As covered in my earlier post, Unique Property Reference Numbers (UPRNs) have been allocated to about 92% of domestic Energy Performance Certificates in DLUHC's most recent release of bulk EPC data.

Energy assessors have allocated UPRNs to 7.7% of records. DLUHC, which manages the EPC registers, has allocated UPRNs to 84.7% of records by matching the addresses to OS AddressBase. The remaining 7.6% of records currently have no UPRNs.

An individual property may have multiple EPCs, but should have only one UPRN. About 25% of the 15,678,307 unique UPRNs in the domestic EPC dataset are allocated to more than one EPC record.

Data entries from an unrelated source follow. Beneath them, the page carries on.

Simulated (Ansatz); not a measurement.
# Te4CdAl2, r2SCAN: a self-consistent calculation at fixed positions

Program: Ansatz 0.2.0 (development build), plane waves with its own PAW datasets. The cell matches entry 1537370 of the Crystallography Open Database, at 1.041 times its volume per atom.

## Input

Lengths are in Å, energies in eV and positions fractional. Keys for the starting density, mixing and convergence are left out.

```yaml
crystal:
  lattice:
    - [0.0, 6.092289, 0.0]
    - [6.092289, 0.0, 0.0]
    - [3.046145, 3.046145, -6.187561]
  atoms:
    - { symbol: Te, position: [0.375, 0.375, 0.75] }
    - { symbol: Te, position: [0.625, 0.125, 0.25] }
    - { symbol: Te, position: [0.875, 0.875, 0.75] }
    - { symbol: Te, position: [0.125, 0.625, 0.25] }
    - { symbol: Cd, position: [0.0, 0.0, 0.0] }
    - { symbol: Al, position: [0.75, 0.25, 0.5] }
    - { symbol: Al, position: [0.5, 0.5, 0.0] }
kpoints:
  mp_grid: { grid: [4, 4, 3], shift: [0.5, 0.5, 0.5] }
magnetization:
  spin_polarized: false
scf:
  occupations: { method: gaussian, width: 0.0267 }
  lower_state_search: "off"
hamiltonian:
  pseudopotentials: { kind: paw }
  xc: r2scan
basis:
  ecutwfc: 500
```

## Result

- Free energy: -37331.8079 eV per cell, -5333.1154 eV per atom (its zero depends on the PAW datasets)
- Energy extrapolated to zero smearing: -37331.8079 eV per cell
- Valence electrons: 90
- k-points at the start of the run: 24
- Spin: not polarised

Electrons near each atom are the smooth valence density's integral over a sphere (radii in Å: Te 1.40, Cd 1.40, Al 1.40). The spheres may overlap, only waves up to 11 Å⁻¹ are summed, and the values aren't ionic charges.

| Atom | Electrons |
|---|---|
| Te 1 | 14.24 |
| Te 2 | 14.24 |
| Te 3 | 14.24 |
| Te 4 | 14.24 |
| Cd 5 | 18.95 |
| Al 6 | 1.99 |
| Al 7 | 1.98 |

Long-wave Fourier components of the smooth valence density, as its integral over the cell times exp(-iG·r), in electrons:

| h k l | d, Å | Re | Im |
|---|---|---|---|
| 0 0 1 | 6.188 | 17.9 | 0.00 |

The vast majority of UPRNs in the EPC dataset have been allocated correctly.

However, in this post I highlight examples of errors in the allocation of UPRNs.


Incorrect UPRNs added by energy assessors

The most obvious errors tend to appear in the allocation of individual UPRNs by energy assessors. Since September 2020 any energy assessor submitting an EPC record to the register has been able to allocate a UPRN from AddressBase.

Some energy assessors may be less than diligent in this task, or be unaware of pitfalls in finding the correct address.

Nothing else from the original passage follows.